Kevin, what do you think that tone - how is that tone communicated? It doesn't seem like it would have enough in there to communicate a full URL. How's that working?
Kevin: Well, it sounds like it might do. The question is, is the bottom one turned in there? It's probably a short form equivalent.
Leo: Oh, they do a URL shortening, of course.
Kevin: My guess is, they're sending something that's like a lookup in their database. It sounded like -
Leo: If you give it a URL like I just did, ask.willsomeone.com, it shortens it to, you know, goo.to/13419 and then modulates it somehow. Yes, that would be easy, wouldn't it. Do you think these would get longer as more and more people use Tone?
Kevin: Yes, it'll be like URL shorteners where they're now often longer than some URLs with 24 characters after the t.co now.
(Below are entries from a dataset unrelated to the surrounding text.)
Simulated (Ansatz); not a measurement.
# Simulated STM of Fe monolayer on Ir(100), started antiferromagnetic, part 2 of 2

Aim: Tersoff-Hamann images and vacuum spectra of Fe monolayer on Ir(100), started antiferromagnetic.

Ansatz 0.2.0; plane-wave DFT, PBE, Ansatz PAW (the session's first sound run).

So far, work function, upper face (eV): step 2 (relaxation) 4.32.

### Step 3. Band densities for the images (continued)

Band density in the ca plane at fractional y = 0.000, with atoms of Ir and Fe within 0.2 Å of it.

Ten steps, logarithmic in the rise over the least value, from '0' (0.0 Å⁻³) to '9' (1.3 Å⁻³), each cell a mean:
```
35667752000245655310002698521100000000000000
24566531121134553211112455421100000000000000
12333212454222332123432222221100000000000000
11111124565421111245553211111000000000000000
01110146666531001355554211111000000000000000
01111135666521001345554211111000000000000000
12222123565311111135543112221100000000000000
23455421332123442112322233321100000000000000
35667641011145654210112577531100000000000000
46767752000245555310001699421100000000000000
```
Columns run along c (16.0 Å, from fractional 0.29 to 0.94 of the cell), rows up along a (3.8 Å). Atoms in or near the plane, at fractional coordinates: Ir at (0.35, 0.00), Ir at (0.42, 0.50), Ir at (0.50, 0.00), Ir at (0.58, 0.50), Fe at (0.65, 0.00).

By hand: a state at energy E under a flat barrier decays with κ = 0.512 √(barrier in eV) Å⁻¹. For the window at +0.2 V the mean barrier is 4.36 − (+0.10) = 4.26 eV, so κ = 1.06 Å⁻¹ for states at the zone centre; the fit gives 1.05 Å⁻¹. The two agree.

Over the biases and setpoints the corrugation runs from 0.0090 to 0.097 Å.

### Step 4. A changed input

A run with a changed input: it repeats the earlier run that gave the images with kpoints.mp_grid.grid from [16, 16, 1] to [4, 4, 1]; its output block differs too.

Leo: The tone will go on for hours, hours. It's nice and short right now. That was funny.
Kevin: That's like I've got ja.mp/k goes to my blog because I caught it on the first day.
Leo: Perfect.
Kevin: Now the URLs are very long, so people can't do that anymore.
Leo: We have our own shortener, TWiT.to, so we can use some nice short ones.
Kevin: You can pick your own space out of that.
Leo: The use case that Google gives - there's not really any use case. Actually, we're the best use case. If you're listening to a podcast and you turn it up - that's actually a good use case.
Kevin: It's kind of a horrible way to do it, but yes.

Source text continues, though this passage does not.